Globalisation and development, in tandem with a growing global population, have led to greater and greater impacts on the natural world as increasingly affluent populations and globally marketed trends have led to huge surges in demand for certain products.

The marketplaces for illegal wildlife products are increasingly virtual. The internet facilitates communication across borders, and provides greater anonymity to illegal traders.

It is important to understand, expose and isolate the most strategic areas for intervention.
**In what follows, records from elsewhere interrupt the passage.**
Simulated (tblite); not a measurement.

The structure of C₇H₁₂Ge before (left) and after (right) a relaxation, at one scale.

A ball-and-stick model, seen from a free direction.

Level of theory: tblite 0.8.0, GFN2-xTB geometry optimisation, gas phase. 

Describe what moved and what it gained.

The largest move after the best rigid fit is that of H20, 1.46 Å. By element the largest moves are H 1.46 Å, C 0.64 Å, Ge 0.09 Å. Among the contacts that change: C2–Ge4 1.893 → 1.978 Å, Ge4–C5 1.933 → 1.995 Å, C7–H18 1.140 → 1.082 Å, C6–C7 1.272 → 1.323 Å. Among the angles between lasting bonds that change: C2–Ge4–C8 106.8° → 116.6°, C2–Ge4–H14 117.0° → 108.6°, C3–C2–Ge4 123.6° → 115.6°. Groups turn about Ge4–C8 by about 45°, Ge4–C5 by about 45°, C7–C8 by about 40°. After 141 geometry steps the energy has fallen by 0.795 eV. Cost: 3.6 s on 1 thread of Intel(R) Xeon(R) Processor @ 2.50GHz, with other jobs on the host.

That’s why Global Initiative’s new project on online Illicit Wildlife Trade “Digital Dangers” is going to address the issues raised by online IWT in three areas:

1 - Known knowns

Most of what we know about online IWT is what we struggle with and we will be tackling these problems with problem-framing briefs that sketch out an agenda for action

2 - Known unknowns

We also know what we need to understand better: the market dynamics of illicit trades, including better information about where marketing and sales takes place, who is involved in transactions, and what role they play in the IWT value chain. We will be doing original research drawing on cutting-edge tech-enabled data analytics on the open web and qualitative research on the trade in specific reptile, bird and flora species in three regions.

3 - Unknown unknowns

We need to develop predictive knowledge the way IWT operates online as new technologies and opportunities become available to traders or as enforcement efforts provide force them to innovate and adapt.

Digital Dangers forms part of a broader project on online environmental crime markets. This project draws together multilateral organisations and civil society, encompassing UNODC, INTERPOL and the Global Initiative in a strategic arrangement that enables each partner to play to their mandate and institutional strengths.

Our goal is to achieve a measurable reduction in environmental crime through the disruption of web based markets and illicit financial flows associated with these markets.